Want an easy three-ingredient pasta that satisfies a mac ‘n cheese craving with elevated cacio e pepe vibes? Try Stanley Tucci’s Pastina Classica recipe, which I recently found on Allrecipes. It’s a creamy pasta made with Parmigiano Reggiano, butter, and teeny tiny pasta.
I trust this particular actor slash celebrity chef not only because he played Julia Child’s husband Paul in Julie & Julia and ate his way through his docuseries Stanley Tucci: Searching for Italy, but also because he’s curious about—and loves to eat—good food. And he knows it’s sometimes the simplest ingredients that really shine.
I remember flipping through cooking magazines as an aspiring wannabe domestic goddess, reading profiles on jet-setting cooks who always seemed to keep pasta and hard cheese stocked in the fridge for late-night arrivals when takeout or groceries might not be available. I imagined a fabulous life where I could craft an easy, breezy, luxuriously gourmet meal at the drop of a hat. (Somehow, there would be candles and wine and jazz records playing in the background, right?) Well, this three-ingredient pasta is that dish, and you can play it on repeat.
This one comes together with minimal effort and an ultra-cheesy payoff in minutes. It’s a warm, nourishing oasis at the end of a long day, a no-brainer for busy weeknights, and the perfect side dish to complement the main event.
How To Make Stanley Tucci’s 3-Ingredient Bowl of Comfort
The recipe is so simple: Cook the pasta, stir it with butter, Parmigiano Reggiano, and some reserved pasta water. That’s it!
Instead of Tucci’s suggested stelline pasta (aka, little stars, estrellas, or pastina), I used the smallest size I could find: teeny tiny Barbie elbows. OK, they’re really called Rummo Elbows No. 160 which sounds like the first movement of a macaroni symphony. (Sign me up for backstage VIP passes.)
I also grated my own hunk of Parmigiano Reggiano cheese instead of buying the pre-grated stuff. It’s a small delight to shave something with a rind over the finished dish. Plus, if there’s one thing I know about celebrity chefs, it’s that a little showmanship involving cheese never hurt anybody.

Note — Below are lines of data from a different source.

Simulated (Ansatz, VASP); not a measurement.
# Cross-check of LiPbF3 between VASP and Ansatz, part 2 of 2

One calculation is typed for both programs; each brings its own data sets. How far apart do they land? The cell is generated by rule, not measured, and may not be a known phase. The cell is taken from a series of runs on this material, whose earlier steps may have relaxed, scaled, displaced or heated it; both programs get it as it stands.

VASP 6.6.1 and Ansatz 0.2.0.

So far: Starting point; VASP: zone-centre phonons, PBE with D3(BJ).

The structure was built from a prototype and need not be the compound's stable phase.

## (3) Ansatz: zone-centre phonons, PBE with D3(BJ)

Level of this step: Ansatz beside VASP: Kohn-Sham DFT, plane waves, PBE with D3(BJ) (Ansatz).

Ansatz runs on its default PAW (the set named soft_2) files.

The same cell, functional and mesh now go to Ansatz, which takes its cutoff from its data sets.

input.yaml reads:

The recipe also calls for one cup plus six tablespoons of finely grated Parmigiano Reggiano. Brownie points if you already know that you’ll get about a cup of grated cheese from every three-ounce wedge of hard cheese sold in stores. I bought an eight-ounce wedge because I would invest in a grated Parmigiano Reggiano vending machine if they made those.
I cooked my pasta one minute short of the instructions on the packaging. Since I knew the pasta was going to stay on the heat for a little longer, I wanted to steer clear of mushy noodle territory. The elbows turned out perfectly chewy even after I tossed them with the reserved pasta water (Don’t throw out that liquid gold!) and two rounds of cheese.
For a finishing touch, salt and pepper everything to taste. Keep in mind that Parmigiano Reggiano is a salty cheese, and the butter is also salted. But even with all that built-in seasoning, a few big pinches of salt and plenty of cracked black pepper made this my new favorite go-to comfort cuisine.